Jackson - Dr. Cole, of Jackson, who has an extensive tract of land in the South, will take a number of Jackson, Starrucca and Susquehanna people south to locate next summer, it is reported.
Glenwood - Mrs. Goss is elevating her chickery above [the] high water mark, as the late floods came near drowning her hens. They were imprisoned for two or three days. AND D. N. Hardy entertained a company on Saturday evening to a warm sugar social. D. N. is [a] genial good fellow, a boy with the boys and a man among men.
Fairdale - H. B. Downer will move to Binghamton about the first of April. Sorry Len is going away. Jessup will miss a good citizen. He has bought a milk route. AND Read Very moved his household goods to Montrose on Monday and shipped them to Pittston where he expects to take up his residence for the present. He is another good boy gone. At that rate how long will it take to clean us out of good fellows?
Brooklyn - Mrs. Isadore McKinney died at her home Feb. 12, 1902, age 53 years. The intimate relation long held by our deceased sister with the members of Lieut. Rogers' Post, No. 143, G.A.R., render it proper that we should place on record our appreciation of her active and zealous work in all matters of interest connected with the Post. Sister McKinney's father, Lemuel Richards, two brothers, Charles and Joseph Richards, and her husband, E. N. McKinney, were all soldiers in the Civil War, and her son, Harry, was a soldier in our late war.

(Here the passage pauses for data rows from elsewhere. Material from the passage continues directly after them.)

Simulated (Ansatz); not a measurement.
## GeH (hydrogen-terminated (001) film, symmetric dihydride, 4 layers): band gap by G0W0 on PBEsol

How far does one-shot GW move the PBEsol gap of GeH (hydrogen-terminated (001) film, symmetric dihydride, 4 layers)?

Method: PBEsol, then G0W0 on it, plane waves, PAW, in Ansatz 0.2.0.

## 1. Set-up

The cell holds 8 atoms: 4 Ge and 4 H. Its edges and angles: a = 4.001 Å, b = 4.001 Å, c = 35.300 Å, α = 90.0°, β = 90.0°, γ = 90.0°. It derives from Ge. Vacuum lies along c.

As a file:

News Briefs - The furniture factory of G. N. Johnson & Son, at LeRaysville, recently destroyed by fire, will be rebuilt. AND "Big Jim," the Ross Park bear, woke up and came out of his hole in Binghamton a few days ago, after enjoying a snooze of 117 days. AND While over in Iowa last week we learned that every farmer who had a wire fence owned his private telephone line. The top wire on the fences are connected by running a wire on the poles across roads and gateways, thereby connecting one farm with another. The expense is inconsequential.It has also been demonstrated that telegraph wires can be used for telephone purpose without any interference or interruption whatever, one with the other. The wire can be used for both purposes at the same time. [Kearney Democrat] AND Gov. Stone has issued a proclamation designating April 4th and 18th as Arbor days. The proclamation stated that the recent floods show the need of forest preservation in Pennsylvania.